Despite early struggles, WSU Cougars control their own destiny

Washington State players celebrate after a 42-16 win over Stanford on Saturday. (Marcio Jose Sanchez / Associated Press)

PULLMAN – Imagine that an anxious Washington State football fan had asked a rational person how many wins the Cougars could achieve in 2016.

Well, maybe not a totally reasonable person, since someone like that likely would have responded, “What? Why are you asking me to predict the actions of 18- through 23-year-olds, you crazy person.”

But at least suppose the fan had asked someone lucid enough to make an educated guess about WSU’s chances in the 2016 campaign. Such a person likely would have pointed to WSU’s opening stretch of Pac-12 play as the crux that would determine whether the Cougars could be good or great in Mike Leach’s fifth season.

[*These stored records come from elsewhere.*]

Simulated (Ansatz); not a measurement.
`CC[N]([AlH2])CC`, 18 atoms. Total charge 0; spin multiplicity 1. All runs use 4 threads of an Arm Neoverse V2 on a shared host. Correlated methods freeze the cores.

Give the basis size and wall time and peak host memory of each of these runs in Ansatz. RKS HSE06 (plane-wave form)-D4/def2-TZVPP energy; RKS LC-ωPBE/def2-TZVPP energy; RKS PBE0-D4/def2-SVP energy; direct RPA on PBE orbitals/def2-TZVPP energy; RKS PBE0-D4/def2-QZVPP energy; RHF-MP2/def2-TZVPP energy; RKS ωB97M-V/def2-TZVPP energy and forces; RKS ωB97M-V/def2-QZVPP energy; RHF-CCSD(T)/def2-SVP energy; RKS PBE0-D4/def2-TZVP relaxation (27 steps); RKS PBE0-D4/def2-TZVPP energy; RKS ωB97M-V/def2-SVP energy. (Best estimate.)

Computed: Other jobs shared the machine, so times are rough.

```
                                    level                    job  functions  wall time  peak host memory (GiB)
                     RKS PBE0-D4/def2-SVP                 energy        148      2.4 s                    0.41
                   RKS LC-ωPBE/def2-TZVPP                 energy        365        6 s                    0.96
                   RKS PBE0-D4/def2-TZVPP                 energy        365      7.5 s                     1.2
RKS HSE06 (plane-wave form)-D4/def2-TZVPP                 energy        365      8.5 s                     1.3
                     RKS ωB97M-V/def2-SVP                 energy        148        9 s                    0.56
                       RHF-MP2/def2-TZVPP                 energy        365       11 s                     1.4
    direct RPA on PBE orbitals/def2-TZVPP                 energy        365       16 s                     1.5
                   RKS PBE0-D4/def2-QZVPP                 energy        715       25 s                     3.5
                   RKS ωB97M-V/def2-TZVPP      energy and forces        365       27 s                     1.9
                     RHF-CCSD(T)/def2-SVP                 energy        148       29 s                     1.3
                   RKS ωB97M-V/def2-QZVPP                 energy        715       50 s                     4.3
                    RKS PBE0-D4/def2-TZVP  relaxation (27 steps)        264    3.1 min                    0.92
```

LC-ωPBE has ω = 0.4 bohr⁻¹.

Oregon and Stanford, the only two teams to win Pac-12 championships over the last seven seasons, up first. Then a homecoming visit from always talented UCLA, followed by a trip to Tempe, where WSU has not won since 2001, to take on Arizona State.

A realist would probably look at that schedule and say that if the Cougars emerged with a 2-2 record in that gantlet then they would set themselves up well for a successful season.

Well, the Cougars (3-2, 2-0 Pac-12) are halfway through Death Valley, and suddenly a .500 record is the absolute worst-case scenario. WSU beat Stanford and Oregon by a combined score of 93-49. The Cougars are favored over the Bruins, who might be without their starting quarterback, and there is every reason to think they are capable of beating ASU on the road.

The Cougars are not yet halfway through the regular season and a lot can still happen. But WSU is in control of its own destiny with regard to a conference championship and the Washington schools are the only ones in the Pac-12, save maybe Colorado, that do not appear to be suffering down years if not outright imploding.

It is good to be good, it is grand to also have mediocre opponents.

Of course, our factual friend would doubtlessly assume that a WSU team that began its toughest stretch by knocking out the two most prominent opponents in decisive fashion would probably be undefeated, and looking at double-digit wins this year.

Had you told this selfsame rationalist that WSU would lose its first two games, neither loss coming to a Power Five team or outside the Pacific Northwest, and he or she would have told you after a few strokes of the chin that 2016 was going to be a real stinker.

But all that has happened, and how can both be true? Well, Leach and the Cougars righted the ship vastly after the Boise State loss and have improved so much that one is left to wonder how many touchdowns the Week 7 Cougars would be favored by over their Week 2 counterparts.

“I think everybody is just fully buying into the system and doing their job,” said receiver Tavares Martin. “Last year, you might have had one or two guys not doing their job, which cost us maybe some wins.”

The thing that was lacking the first two weeks was toughness, according to Leach. The defense in particular looked flat against Eastern Washington, seeming to have lost whatever spark it developed at the end of the 2015 season.

There were few better examples of toughness that what the WSU defense exhibited at the start of the Stanford game, holding the Cardinal to consecutive three-and-outs and giving up just 11 yards of field position after an interception.

That stand allowed the WSU offense to find its footing and score first.

“Our offense, more than most years, we feed off the defense a lot,” receiver Gabe Marks said. “They’ve got a lot of energy over there and we usually just try to focus on just doing our job on offense. But seeing them get stops and everything like that gives us the confidence to want to go out there and make plays for them.”

As it stands right now, no team is improving at a faster clip than the Cougars and it feels almost inevitable that for the second straight season WSU will begin the year with one of the Pac-12’s worst losses yet spend the season as the one team nobody wants to play.

Which just goes to show, preseason prognostication is the sport of fools, not rational people.